Review of the last few applied patches...

Rob Landley rob at landley.net
Fri May 19 15:25:42 PDT 2006


On Friday 19 May 2006 2:14 pm, Bernhard Fischer wrote:
> >I just hand edited the duplicate strings output to remove the false
> > positives, and there's 615 left.  (See attachment.)
>
> do you mean --merge-all-constants ?. Sounds a bit dangerous and
> doesn't seem to gain much:
> $ size busybox_old busybox_unstripped
>    text	   data	    bss	    dec	    hex	filename
>  848951	   9100	 645216	1503267	 16f023	busybox_old
>  848735	   9100	 645216	1503051	 16ef4b	busybox_unstripped
>
> I think we should try to (manually) reuse as much strings as possible
> anyway.

A) If it really is constant it doesn't _sound_ dangerous.
B) The file I attached was 13k, which is noticeably larger than 200 bytes. :)
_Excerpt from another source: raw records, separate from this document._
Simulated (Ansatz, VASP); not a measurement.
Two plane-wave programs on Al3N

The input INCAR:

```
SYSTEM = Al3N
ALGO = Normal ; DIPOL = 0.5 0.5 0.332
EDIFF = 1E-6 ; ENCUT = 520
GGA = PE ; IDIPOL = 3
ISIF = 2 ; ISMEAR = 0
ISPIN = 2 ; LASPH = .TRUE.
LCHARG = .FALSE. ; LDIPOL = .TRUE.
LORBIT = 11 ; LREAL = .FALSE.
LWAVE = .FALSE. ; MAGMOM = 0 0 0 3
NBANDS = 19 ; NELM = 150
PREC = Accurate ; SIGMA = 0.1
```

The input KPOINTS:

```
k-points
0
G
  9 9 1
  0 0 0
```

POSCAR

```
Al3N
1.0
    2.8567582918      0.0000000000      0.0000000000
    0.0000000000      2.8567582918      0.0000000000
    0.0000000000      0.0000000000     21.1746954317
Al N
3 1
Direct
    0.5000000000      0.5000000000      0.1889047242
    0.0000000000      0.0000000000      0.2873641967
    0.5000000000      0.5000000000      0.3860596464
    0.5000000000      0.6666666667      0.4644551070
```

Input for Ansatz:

> >15128: I'd have removed it.
>
> done.

Woot.

> >15126: Fine.  Should add the llist note to the TODO.  In fact I should go
> >through the todo thread from last month and add all the minor todo items
> >to the TODO.
>
> Please do.

I have a todo item to collate the todo lists.  This is _sad_.

> >15124: What is strings.h needed for again?  Does this #include make a
> > warning
>
> str{,n}casecmp()
>
> >go away, or is some future "remove unnecessary #includes" pass going to
> > just undo this again?  There's no rationale as to _why_ this was
> > included.  Maybe it was in the email.
>
> It was in the checkin message for the -stable branch.

Under linux, #include <string.h> defines strcasecmp(), which is why we didn't 
see a warning.  You don't need strings.h.  In fact having a separate 
"string.h" and "strings.h" at all strikes me as deep and abiding stupidity on 
the part of somebody upstream.  There's no _CHANCE_ to keep those straight in 
one's head, and no obvious reason to try.  (Hence linux including one from 
the other for sanity.)

What exactly is the problem being solved here?  (Doesn't build on some 
platform that's more pedanitc/less sane than Linux?  Which one?)

> >15119: Nitpick: If you're going to fix the comment why didn't you fix the
> >\ after the ` to be an /?  The code itself looks fine...
>
> I admit that i overread the wrong tick in Yann's patch.

I said it was a nitpick...

Rob
-- 
Never bet against the cheap plastic solution.